Quote Originally Posted by Lissou View Post
It's a complex issue (the reason for female-only chess, not the recent thing about excluding trans women while also excluding trans men, that's just plain stupid). Girls aren't really encouraged to pursue chess. When they do it's often despite everyone rather than with their support. Then they go through hoops and are told every step of the way that they don't belong. So many of them don't make it as far as men do. And those who do have to deal with decades of receiving less support and less encouragement than they would have as boys. Then the enter tournaments and because of the discrepancy they have basically zero chance getting a title. Like, the best female player right now is ranked behind over 100 men.

So they created female-only tournaments to try and encourage women, tell they it's okay for them to play chess too, that they're welcome, that they can do it in a place where they won't have to deal with sexist remarks and so on. But those don't get as much funding, don't get as much attention, and so the whole thing gets perpetuated in a different way. It becomes a "lesser tournament" if you will. And you're in a position where female players can join the open tournament and know there probably won't get anywhere or join the female tournament and get titles that people won't respect much.

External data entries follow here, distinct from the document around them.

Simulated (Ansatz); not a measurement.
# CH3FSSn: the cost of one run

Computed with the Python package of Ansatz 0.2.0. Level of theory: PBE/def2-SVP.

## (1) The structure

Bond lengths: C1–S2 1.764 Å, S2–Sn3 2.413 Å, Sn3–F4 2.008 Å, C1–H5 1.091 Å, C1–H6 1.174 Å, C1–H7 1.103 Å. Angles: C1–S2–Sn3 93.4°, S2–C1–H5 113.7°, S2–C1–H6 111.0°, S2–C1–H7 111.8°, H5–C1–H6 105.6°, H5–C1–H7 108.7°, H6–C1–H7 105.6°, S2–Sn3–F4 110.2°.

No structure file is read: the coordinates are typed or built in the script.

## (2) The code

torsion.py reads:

Any solution needs to make changes that are so big, we can't just hope for them to happen but they would cost a fortune to implement by "force". I mean it's basically the definition of the long-lasting consequences of a systemic discrimination even once we try to fix said discrimination.

So long story short, that's why there are separate tournaments and it's difficult to know if it's helping or hurting in the long run.
Incidentally this is why there's practically any gendered sports at all. Thanks for explaining it very well!